Files
data-engineering-zoomcamp/05-batch/code/cloud.md
2024-01-08 17:51:51 +01:00

2.9 KiB

Running Spark in the Cloud

Connecting to Google Cloud Storage

Uploading data to GCS:

gsutil -m cp -r pq/ gs://dtc_data_lake_de-zoomcamp-nytaxi/pq

Download the jar for connecting to GCS to any location (e.g. the lib folder):

gsutil cp gs://hadoop-lib/gcs/gcs-connector-hadoop3-2.2.5.jar

See the notebook with configuration in 09_spark_gcs.ipynb

(Thanks Alvin Do for the instructions!)

Local Cluster and Spark-Submit

Creating a stand-alone cluster (docs):

./sbin/start-master.sh

Creating a worker:

URL="spark://de-zoomcamp.europe-west1-b.c.de-zoomcamp-nytaxi.internal:7077"
./sbin/start-slave.sh ${URL}

# for newer versions of spark use that:
#./sbin/start-worker.sh ${URL}

Turn the notebook into a script:

jupyter nbconvert --to=script 06_spark_sql.ipynb

Edit the script and then run it:

python 06_spark_sql.py \
    --input_green=data/pq/green/2020/*/ \
    --input_yellow=data/pq/yellow/2020/*/ \
    --output=data/report-2020

Use spark-submit for running the script on the cluster

URL="spark://de-zoomcamp.europe-west1-b.c.de-zoomcamp-nytaxi.internal:7077"

spark-submit \
    --master="${URL}" \
    06_spark_sql.py \
        --input_green=data/pq/green/2021/*/ \
        --input_yellow=data/pq/yellow/2021/*/ \
        --output=data/report-2021

Data Proc

Upload the script to GCS:

TODO

Params for the job:

  • --input_green=gs://dtc_data_lake_de-zoomcamp-nytaxi/pq/green/2021/*/
  • --input_yellow=gs://dtc_data_lake_de-zoomcamp-nytaxi/pq/yellow/2021/*/
  • --output=gs://dtc_data_lake_de-zoomcamp-nytaxi/report-2021

Using Google Cloud SDK for submitting to dataproc (link)

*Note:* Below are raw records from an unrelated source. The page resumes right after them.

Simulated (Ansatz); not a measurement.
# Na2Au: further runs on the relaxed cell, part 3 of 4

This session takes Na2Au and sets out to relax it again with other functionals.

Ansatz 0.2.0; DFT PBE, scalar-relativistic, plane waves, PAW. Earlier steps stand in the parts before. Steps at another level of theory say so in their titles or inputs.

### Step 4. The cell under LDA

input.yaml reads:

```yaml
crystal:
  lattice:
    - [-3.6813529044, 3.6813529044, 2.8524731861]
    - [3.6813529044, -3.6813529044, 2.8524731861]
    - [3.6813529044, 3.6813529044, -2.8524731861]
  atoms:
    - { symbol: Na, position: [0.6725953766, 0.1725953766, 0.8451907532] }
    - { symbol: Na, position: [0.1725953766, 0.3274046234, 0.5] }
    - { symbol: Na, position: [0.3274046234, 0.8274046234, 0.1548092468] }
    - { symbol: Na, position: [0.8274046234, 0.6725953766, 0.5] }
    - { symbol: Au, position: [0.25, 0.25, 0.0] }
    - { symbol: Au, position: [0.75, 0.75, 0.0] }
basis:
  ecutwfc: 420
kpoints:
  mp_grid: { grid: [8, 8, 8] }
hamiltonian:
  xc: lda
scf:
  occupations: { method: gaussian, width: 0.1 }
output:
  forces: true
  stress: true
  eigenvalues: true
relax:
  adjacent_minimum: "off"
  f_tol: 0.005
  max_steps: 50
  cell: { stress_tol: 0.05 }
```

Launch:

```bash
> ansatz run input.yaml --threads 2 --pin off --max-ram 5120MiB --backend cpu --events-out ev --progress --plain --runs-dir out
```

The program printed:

gcloud dataproc jobs submit pyspark \
    --cluster=de-zoomcamp-cluster \
    --region=europe-west6 \
    gs://dtc_data_lake_de-zoomcamp-nytaxi/code/06_spark_sql.py \
    -- \
        --input_green=gs://dtc_data_lake_de-zoomcamp-nytaxi/pq/green/2020/*/ \
        --input_yellow=gs://dtc_data_lake_de-zoomcamp-nytaxi/pq/yellow/2020/*/ \
        --output=gs://dtc_data_lake_de-zoomcamp-nytaxi/report-2020

Big Query

Upload the script to GCS:

TODO

Write results to big query (docs):

gcloud dataproc jobs submit pyspark \
    --cluster=de-zoomcamp-cluster \
    --region=europe-west6 \
    --jars=gs://spark-lib/bigquery/spark-bigquery-latest_2.12.jar \
    gs://dtc_data_lake_de-zoomcamp-nytaxi/code/06_spark_sql_big_query.py \
    -- \
        --input_green=gs://dtc_data_lake_de-zoomcamp-nytaxi/pq/green/2020/*/ \
        --input_yellow=gs://dtc_data_lake_de-zoomcamp-nytaxi/pq/yellow/2020/*/ \
        --output=trips_data_all.reports-2020